How to modify the index of a Dataset

Hi All,

below there is the map function that I’m trying to build. I would need to have in my final dataset also a datetime column and I also need that the indexes are the inspectionId and not the servicePointId (my metrics are evaluated on the ServicePoint type). I know that right now is not possibile to have non numeric columns.

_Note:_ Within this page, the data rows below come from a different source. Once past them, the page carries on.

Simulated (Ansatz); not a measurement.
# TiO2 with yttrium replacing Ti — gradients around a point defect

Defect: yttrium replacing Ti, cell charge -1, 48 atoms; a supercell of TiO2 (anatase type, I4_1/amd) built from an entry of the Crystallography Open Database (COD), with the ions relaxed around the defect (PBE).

There is a way to modify the index of the Dataset using as index the concatenation of

inspectionId + ‘_’ + inspectionDate?

function map(batch, inspections, job) {
    var offsetExpression = job.offsetExpression;
    var expressionsAtInspectionDate = job.expressionsAtInspectionDate;
    var expressionsAtFeaturesDate = job.expressionsAtFeaturesDate;
    var inspectionDate, featuresDate, servicePointId, spec, offset, emr, servicePointDatasetAtInspectionDate, servicePointDatasetAtEvalMetricsDateTime, servicePointDataset;
    var servicePointDatasets = [];

    _.each(inspections, function (inspection) {
        inspectionDate = inspection.executionStartDateTime;
        servicePointId = inspection.servicePointId;

        spec = EvalMetricsSpec.make({
            ids: [servicePointId],
            expressions: expressionsAtInspectionDate,
            start: inspectionDate,
            end: inspectionDate,
            interval: 'DAY'
        });
        emr = ChInRevproTdServicePoint.evalMetrics(spec);
        servicePointDatasetAtInspectionDate = Dataset.fromEvalMetricsResult(emr);

        offset = emr.result.get(servicePointId).get(offsetExpression).data().first();
        featuresDate = inspectionDate.clone();
        featuresDate = featuresDate.addDays(-offset).toDateMidnight().moveToFirstDayOfMonth().plusDays(-1);

        spec = EvalMetricsSpec.make({
            ids: [servicePointId],
            expressions: expressionsAtFeaturesDate,
            start: featuresDate,
            end: featuresDate,
            interval: 'DAY'
        });
        emr = ChInRevproTdServicePoint.evalMetrics(spec);
        servicePointDatasetAtEvalMetricsDateTime = Dataset.fromEvalMetricsResult(emr);

        servicePointDataset = Dataset.concatenate([servicePointDatasetAtInspectionDate, servicePointDatasetAtEvalMetricsDateTime], 1)
        servicePointDatasets.push(servicePointDataset);
    });

    var batchDataset = Dataset.concatenateDatasets(servicePointDatasets);

    // Save dataset to S3
    var filename = 'batchDataset' + batch;
    var delimiter = ',';
    var fileContent = __createCsvString(batchDataset, delimiter);
    var file = S3File.make({
        contentType: 'text/csv; delimiter="' + delimiter + '"',
        contentEncoding: 'gzip',
        url: PathUtils.join(job.datasetFolder, filename + '.csv')
    });
    logger.info('Saving dataset to file ' + file.url);
    var encodedContent = S3File.encode(fileContent, file.contentType, file.contentEncoding);
    file.writeEncoded(encodedContent);

    return {
        'key': file.url
    };
}

Best,
Mario

If you have a dataset
var ds = Dataset.fromSpec(TensorSpec.make({flattenedData: [1, 2, 3, 4], shape: [2, 2], indices: {0: ['1', '2'], 1: ['A', 'B']}, axes: ["time", "features"]}));

and you want to update the indices along axis 0 (the rows) you can directly update like this:
ds.indices["0"] = ['3', '4'];

But I would not recommend it as there is not validation and you could just pass: ds.indices[0] = ['3']; and it would not complain but lead to downstream errors since it does not match the shape of the dataset.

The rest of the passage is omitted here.